The reasons are at least twofold:
Firstly, the king was very possessive of Neuschwanstein Castle. Not only should no one else ever enter, let alone live in it. There was also a rumor that Ludwig II had decreed that Neuschwanstein Castle was to be blown up after his death. Since German leaders like to go a little crazy when their careers come to an end, such an overreaction could not be ruled out.
Second, although the Bavarian government found Neuschwanstein aesthetically and financially dreadful, it already had new plans for the magnificent building.
Until then, castles had been functional buildings that served defensive, accommodation, government or at least representative purposes. An old castle could house a district court or a high school if necessary. Neuschwanstein, however, was not suitable for any of these purposes, because the border to Austria was already defended by the Alps – and anyway: who is afraid of Austria? -, and because nobody lived near the castle. Furthermore, a courthouse or other office building that could not be reached for a few months due to deep snow was impractical.
So what to do with Neuschwanstein? To use it as a movie set was the obvious and good idea until a boring official pointed out that cinematography had not been invented in 1886.
As with the Singers’ Hall (chapter 166), Wartburg Castle served as inspiration for the question of follow-up use. Although only partially accessible to visitors, it had become a popular destination for excursions and travel. A few years earlier, an inn had opened in that castle. Guest rooms accommodated visitors from all over Europe, who were guided through the castle from 6 o’clock in the morning.

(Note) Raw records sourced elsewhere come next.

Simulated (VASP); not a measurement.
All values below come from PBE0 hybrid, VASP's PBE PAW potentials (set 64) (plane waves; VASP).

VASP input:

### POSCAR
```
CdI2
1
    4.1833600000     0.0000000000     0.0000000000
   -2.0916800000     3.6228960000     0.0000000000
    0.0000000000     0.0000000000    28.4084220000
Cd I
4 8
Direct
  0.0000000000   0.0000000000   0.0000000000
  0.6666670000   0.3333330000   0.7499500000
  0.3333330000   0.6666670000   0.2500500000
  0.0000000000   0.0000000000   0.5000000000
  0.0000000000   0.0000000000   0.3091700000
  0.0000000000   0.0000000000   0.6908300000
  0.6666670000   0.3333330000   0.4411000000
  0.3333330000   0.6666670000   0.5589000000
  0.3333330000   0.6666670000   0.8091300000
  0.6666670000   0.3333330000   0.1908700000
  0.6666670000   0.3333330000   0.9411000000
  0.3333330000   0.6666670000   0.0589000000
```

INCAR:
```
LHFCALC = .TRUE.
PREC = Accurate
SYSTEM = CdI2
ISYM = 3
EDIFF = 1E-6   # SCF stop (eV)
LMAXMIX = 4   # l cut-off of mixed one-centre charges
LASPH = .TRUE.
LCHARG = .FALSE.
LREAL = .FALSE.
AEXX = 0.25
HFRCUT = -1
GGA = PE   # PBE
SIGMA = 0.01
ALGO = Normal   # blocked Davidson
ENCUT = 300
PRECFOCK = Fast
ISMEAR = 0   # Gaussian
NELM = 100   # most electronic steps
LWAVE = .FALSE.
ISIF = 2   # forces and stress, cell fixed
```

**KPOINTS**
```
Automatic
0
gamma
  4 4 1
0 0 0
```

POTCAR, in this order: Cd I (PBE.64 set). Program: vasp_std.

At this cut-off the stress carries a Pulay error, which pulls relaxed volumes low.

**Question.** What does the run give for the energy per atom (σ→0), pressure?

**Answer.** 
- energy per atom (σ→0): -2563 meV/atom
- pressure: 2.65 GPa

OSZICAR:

It was the birth of castle tourism.
What seems perfectly normal to us now, was like a revolution back then. Common people, even foreigners, could walk through princely and royal chambers. And the princely and royal houses were dependent on entrance fees. They had to sell fridge magnets and other frippery to finance their lifestyle. Tourism was the forerunner of the revolution, one could say.
And the Bavarian government recognized this opportunity.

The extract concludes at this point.